Easton FMJ 5mm
The FMJ 5mm remains the reference heavy-weight-forward elk arrow. The aluminium jacket adds real grains without going to a full 300-spine build, and the HIT insert takes broadhead alignment out of the argument. You pay for it.
What bowhunters actually say
If you’re smashing through bone or into the cambium of an oak tree, you’ll stand a better chance that your arrow will survive.

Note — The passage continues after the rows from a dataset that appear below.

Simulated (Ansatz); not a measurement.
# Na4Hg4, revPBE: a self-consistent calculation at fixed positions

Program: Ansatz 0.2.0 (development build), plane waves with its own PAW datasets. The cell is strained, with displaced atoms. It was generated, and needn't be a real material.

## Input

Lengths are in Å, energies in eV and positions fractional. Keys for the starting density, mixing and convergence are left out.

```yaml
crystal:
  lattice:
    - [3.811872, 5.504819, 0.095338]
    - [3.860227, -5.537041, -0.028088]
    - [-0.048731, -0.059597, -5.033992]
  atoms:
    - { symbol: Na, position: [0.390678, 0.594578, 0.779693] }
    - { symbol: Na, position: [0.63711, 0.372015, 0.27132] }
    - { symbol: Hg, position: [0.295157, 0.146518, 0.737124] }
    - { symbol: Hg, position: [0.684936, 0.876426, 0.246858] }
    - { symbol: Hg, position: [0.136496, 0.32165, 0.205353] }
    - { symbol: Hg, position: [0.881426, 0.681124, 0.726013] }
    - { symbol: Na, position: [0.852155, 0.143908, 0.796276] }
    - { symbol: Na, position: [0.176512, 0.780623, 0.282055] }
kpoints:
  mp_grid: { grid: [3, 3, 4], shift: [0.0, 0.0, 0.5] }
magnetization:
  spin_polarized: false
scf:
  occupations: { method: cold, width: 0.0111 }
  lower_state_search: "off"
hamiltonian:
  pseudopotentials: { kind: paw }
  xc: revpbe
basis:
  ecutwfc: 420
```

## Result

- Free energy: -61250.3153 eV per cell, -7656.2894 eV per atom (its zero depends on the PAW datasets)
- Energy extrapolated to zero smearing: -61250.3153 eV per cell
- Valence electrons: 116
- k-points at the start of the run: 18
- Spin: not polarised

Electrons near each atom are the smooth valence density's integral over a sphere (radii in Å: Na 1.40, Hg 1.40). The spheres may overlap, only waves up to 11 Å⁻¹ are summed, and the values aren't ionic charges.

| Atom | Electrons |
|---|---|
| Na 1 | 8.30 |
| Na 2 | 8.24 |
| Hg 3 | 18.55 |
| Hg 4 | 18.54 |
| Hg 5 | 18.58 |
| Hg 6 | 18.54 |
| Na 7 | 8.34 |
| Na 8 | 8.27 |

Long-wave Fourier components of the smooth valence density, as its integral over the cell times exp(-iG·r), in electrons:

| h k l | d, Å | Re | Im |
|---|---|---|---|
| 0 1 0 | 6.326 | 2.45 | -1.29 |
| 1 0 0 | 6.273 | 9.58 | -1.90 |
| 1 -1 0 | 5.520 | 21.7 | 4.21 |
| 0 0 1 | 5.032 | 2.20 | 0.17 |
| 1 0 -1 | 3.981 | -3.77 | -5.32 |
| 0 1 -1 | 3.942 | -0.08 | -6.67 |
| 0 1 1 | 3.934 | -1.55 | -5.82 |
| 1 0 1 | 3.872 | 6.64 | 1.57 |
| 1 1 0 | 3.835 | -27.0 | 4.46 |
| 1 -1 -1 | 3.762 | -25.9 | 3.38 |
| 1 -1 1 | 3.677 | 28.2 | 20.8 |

Scott Einsmann, Outdoor Life, on the Axis/FMJ family shaft wall thickness
Real specs
| Spec | Value |
|---|---|
| GPI by spine | 250: 11.5 / 300: 12.0 / 340: 11.3 / 400: 10.2 / 500: 9.1 |
| Spine options | 250, 300, 340, 400, 500 |
| Diameter | .204 inner, aluminium jacket over carbon |
| Straightness | +/- .002 (Match Grade +/- .001) |
| Weight tolerance | +/- 1 grain |
| Stock components | 5mm HIT insert 16 gr, 5mm X Nock 9 gr |
| MSRP per dozen | USD 220 to 380 per dozen depending on grade |
Field performance
Elk hunters build FMJ 340 with 100 grain brass HIT plus a 125 grain broadhead for 500 to 520 grain finished weight and 15 to 17 percent FOC. Whitetail shooters usually drop back to Axis 5mm at that draw weight because the FMJ can be over-arrowed for the range.
Common complaints
Cost per dozen is the loudest complaint on Rokslide and Archery Talk. The aluminium jacket also dents on hard target hits; a bent jacket does not always show up on a spinner but will still shed FOC.
Who should shoot it
Bowhunters chasing elk, moose, hogs, or bear where penetration mass matters more than 5 fps of speed.